Over the weekend I received an unnecessarily brutal review for Angst on Amazon. I’ve got a pretty thick skin after so many years, and there are enough people who enjoy my books that I can roll with the occasional bad review. But this one stung. Maybe it was bad timing. Maybe I just wasn’t in the mood to be kicked, but this review really felt like the reader wanted to make me feel bad.

I went back to reread it for this blog post. I wanted to see if I could glean anything constructive from it. (Nope.) I was, however, rewarded for going back. To my surprise, some kind soul had just posted a five star review to both Amazon and Goodreads. (Thank you Mr. Clark, your timing couldn’t have been better.)

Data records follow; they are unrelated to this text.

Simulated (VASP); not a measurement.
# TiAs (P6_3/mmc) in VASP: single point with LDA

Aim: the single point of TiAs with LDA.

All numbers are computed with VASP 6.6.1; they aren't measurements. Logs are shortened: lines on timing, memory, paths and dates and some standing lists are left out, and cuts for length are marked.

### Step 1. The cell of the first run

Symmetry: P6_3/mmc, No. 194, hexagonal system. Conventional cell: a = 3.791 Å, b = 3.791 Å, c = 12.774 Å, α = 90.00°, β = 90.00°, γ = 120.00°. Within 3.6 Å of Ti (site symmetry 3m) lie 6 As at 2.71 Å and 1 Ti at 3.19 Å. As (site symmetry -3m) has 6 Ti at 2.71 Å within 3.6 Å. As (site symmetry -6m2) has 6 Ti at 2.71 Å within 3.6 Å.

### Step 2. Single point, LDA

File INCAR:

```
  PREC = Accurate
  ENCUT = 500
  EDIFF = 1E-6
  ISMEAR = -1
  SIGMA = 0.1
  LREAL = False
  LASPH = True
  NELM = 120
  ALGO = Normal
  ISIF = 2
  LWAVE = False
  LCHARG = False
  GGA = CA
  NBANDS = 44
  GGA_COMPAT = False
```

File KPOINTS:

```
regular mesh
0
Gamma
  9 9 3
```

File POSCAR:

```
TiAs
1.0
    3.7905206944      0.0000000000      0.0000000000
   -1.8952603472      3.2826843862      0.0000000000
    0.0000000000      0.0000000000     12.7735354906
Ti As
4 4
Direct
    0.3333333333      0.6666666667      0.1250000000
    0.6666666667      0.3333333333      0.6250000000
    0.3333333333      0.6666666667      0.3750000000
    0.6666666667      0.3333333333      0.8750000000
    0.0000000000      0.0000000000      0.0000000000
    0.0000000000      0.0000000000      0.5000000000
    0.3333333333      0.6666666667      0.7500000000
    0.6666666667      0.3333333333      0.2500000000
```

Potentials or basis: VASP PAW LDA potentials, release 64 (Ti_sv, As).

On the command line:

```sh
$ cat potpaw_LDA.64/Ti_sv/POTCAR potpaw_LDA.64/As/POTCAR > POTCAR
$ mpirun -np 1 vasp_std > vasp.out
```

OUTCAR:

I do get that not everyone is going to like my writing. I actually worked hard over the last several years to undersell my books at conventions. If someone stopped by the booth I would ask what they liked to read. If they said Science Fiction or Dark Fantasy – I would discourage them from purchasing Angst. If they were still interested, I’d then let them know my books aren’t life changing, they’re fun.

It seems tedious but this exercise accomplished a lot. Not only did I end up with readers who were more likely to enjoy my books, there was a greater chance they would come back for more. This also left the door open for people interested in my writing if I were to ever tackle another genre. I don’t enjoy selling something to people that they don’t want or need. It’s not easy to do this online.

I recently finished Stephen King’s On Writing : A Memoir Of The Craft. I highly recommend this book to everyone, especially creative types. Sure, there is writing advice – great writing advice – but that advice is wrapped around stories about how King got to where he is today. I laughed at some of his stories about growing up; many of them sounded like something my dad would share. I also learned some things about King I hadn’t expected.

There was one piece of advice King shared that I found to be incredibly validating. After completing an early draft of a novel, I share with my wife and a group of close friends. People who I know will be critical without being unkind.

Many writers disagree with this, and I’ve had authors argue with me about it during panels at conventions. They believe you should seek unbiased opinions for that first draft. Go to a writer’s group so they can rake your story over the coals and make you feel shitty.

The thing is, I don’t write for other writers. Most of them post judgy reviews of Angst as if they were expecting To Kill A Mockingbird. (I certainly don’t watch a movie like The Hulk and expect Breakfast at Tiffany’s.)

King refers to the Ideal Reader (IR) as the people you actually write for. King’s initial IR is his wife, who he dotes on throughout the book. I’ve always thought my IR are people who enjoy my company and get my sense of humor. It may sound a little ego-centric, but if you like to read fantasy, and you like me, there’s a good chance you’ll enjoy my writing. Since it’s harder to vet readers and find my IRs online, I have a plan.

Moving forward, if you are interested in reading my books, please come to Kansas City first. Let’s meet for a few hours and talk over drinks, I’m sure I’ll share a story or two. If we get along, you’ll probably enjoy my books. (Please consider leaving a review if you do.) If you are mortally offended by my presence, please move along to whatever makes you happy. It’ll be better for both of us.